Handle possible race condition when using ExecutorEventEmitter

jfhbrook / pyee

A rough port of Node.js's EventEmitter to Python with a few tricks of its own

https://github.com/jfhbrook/public

MIT License

371 stars 39 forks source link

Handle possible race condition when using ExecutorEventEmitter #76

Closed forslund closed 4 years ago

forslund commented 4 years ago

We've had an error report in Mycroft with an exception when removing a once handler.

Been trying to reproduce and I think it's a race condition. We have a sequence which sets up a once listener waits for 5 seconds for the listener to be called. If the handler is called it returns immediately if the 5 seconds passes without the handler being triggered the listener is removed.

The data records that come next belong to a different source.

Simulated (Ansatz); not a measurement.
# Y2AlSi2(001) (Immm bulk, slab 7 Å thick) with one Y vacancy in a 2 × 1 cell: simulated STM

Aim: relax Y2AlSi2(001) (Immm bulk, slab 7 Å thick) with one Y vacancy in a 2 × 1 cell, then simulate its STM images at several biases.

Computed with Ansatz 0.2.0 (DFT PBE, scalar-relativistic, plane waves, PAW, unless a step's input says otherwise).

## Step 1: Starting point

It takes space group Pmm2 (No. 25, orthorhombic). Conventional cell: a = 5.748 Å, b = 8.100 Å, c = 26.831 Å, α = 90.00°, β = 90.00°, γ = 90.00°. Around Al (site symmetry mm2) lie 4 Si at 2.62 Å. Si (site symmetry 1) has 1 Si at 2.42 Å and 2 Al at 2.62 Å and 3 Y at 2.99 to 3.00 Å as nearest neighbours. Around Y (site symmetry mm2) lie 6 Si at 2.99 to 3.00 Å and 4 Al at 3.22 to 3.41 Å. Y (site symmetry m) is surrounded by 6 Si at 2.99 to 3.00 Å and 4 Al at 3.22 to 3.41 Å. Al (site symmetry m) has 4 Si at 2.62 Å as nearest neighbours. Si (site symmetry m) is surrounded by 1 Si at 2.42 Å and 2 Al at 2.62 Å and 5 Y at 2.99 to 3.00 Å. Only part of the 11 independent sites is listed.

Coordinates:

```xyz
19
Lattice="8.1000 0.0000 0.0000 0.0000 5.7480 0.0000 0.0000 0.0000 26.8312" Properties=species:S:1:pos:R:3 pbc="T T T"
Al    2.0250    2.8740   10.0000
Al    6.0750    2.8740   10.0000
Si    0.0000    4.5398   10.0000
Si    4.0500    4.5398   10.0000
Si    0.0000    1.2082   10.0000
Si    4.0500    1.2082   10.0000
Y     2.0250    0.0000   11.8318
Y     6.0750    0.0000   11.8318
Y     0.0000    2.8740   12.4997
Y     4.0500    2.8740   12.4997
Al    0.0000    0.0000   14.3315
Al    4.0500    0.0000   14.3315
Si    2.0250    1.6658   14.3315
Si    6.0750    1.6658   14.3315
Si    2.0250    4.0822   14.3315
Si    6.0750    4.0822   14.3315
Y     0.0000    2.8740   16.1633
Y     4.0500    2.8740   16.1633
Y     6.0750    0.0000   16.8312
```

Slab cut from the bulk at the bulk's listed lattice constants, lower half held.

Sometimes (quite rarely) the handler gets called, 5 seconds times out and removes the listener. THEN the once wrapper tries to remove the listener.

A try/except block may be a simple solution to remove the exception log

def _wrapper(f):
            def g(*args, **kwargs):
                try:
                    self.remove_listener(event, f)
                except KeyError:
                    # log warning or something
                    pass  # or possibly return

                # f may return a coroutine, so we need to return that
                # result here so that emit can schedule it
                return f(*args, **kwargs)

            self._add_event_handler(event, f, g)

A proper solution would be to have a lock around the critical section(s)

jfhbrook commented 4 years ago

Thanks for the report! I'll try to take a closer look this weekend.

jfhbrook commented 4 years ago

~Which class is this? Is this the BaseEventEmitter or the ExecutorEventEmitter?~ read the topic

jfhbrook commented 4 years ago

(it might not matter, it sounds like the move is to make the base EE thread-safe anyhow)

forslund commented 4 years ago

Yeah might be just as well to handle it in the BaseEmitter.

I'll see if I can get some spare time and clobber together a suggestion...

jfhbrook commented 4 years ago

mulling this over, I think it might not be a locking issue - like it sounds like what's happening is:

you set the once, which adds a handler to remove the listener not after it's fired but after the async handler completes
the event fires at t=0, kicking off an async handler
the async action is incomplete at t=1 and a timeout occurs, triggering a manual handler removal
the async action completes at t=2, triggering an automated handler removal of a handler that's already been removed

so while I could probably add a lock to the BaseEventEmitter around some of the fiddly bits (that's a good idea regardless), I think the answer here is to make the once handlers robust against the handler being removed out-of-band prior to the once's cleanup, and/or have the once remove its own listener prior to the async handler completing. something like that.

forslund commented 4 years ago

Yes that's pretty much what I think is happening as well.

I see two ways of making it more robust,

One: the simple try / except above Two: Making explicit checks that event and f still exist in the event before removing the listener. This will require locking since check + pop cannot be atomic (afaik)

Edit: Since you've got much more insight than me in the architecture here, maybe you have a better idea?

jfhbrook commented 4 years ago

Yeah no, we're of similar minds here. I mulled over making sure the remove runs on the same tick as the trigger, rather than waiting for the callback to complete - I think this is more correct anyway and might ninja it in there, as a digression - but you should still be able to trigger this for a synchronous call.